The region shown is about 150 million light years across.

Table 2 shows the relative placing of our *MetaBlade* (MB) Beowulf and the loaned *MetaBlade2* (MB2) Beowulf as well as 212 nodes of our newly-installed, 240-node *Green Destiny* (GD) Bladed Beowulf with respect to Mflops/processor. All three systems perform well on a performance-per-processor basis. So, although the RLX System 324 was designed for web hosting, we have demonstrated that it shows promise as a high-performance computing platform as well.

Per processor for this benchmark, the performance of the Transmeta Crusoe TM5800 with CMS 4.3.1 is about twice that of the Intel Pentium Pro 200 which was used in the Loki Beowulf cluster that won the Gordon Bell Price/Performance Award in 1997 and performs about the same as the 533-MHz Compaq Alpha processors used in the Avalon cluster. The Transmeta Crusoe TM5800, while architecturally identical to the TM5600, uses a newer version of CMS (i.e., 4.3.1) that performs approximately 25% better than CMS 4.2.6.

#### 5 Performance Metrics

Despite Hennessy and Patterson [7] having shown the pitfalls of using processor clock speed, instructions per second (ips), and floating-point operations per second (flops) as performance metrics, scientists still tend to evaluate the performance of computing platforms based on floating-point operations per second (and even worse, some scientists compare processor clock speeds across different families of processors) despite the introduction of benchmark suites such as NAS [1] and SPEC [10]. However, the most prominent benchmarking list in the high-performance computing community has been the Top500 list at http://www.top500.org. This list is based on the "flop" rating of a single benchmark, i.e., Linpack, which solves a dense system of linear equations.

#### 5.1 ToPPeR: Total Price-Performance Ratio

At SC, the world's premier supercomputing conference, the Gordon Bell Awards are based on performance (where performance is measured in "flops") and price-performance ratio (where price is the cost of acquisition and performance is in "flops"). However, we propose a new (but related) performance metric: total price-performance ratio (ToPPeR) where total price is the total cost of ownership.

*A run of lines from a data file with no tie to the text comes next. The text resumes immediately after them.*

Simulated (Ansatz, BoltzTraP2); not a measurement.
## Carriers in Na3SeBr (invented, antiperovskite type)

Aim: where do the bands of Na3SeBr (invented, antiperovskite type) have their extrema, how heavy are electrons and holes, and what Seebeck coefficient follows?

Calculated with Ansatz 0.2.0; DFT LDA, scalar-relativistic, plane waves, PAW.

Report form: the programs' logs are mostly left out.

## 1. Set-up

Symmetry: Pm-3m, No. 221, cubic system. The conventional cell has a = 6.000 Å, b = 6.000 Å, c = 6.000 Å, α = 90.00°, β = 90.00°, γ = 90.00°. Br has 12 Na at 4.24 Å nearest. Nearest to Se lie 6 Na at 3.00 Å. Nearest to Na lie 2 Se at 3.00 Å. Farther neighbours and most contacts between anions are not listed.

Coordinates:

Total cost of ownership (TCO) refers to all the expenses related to buying, owning, and maintaining a computer system within an organization. We break TCO into two components: acquisition cost (AC) and operating cost (OC), i.e., TCO = AC + OC. (To ensure a simple but still valid model, we assume that a given cost includes both the direct and indirect costs to an institution.)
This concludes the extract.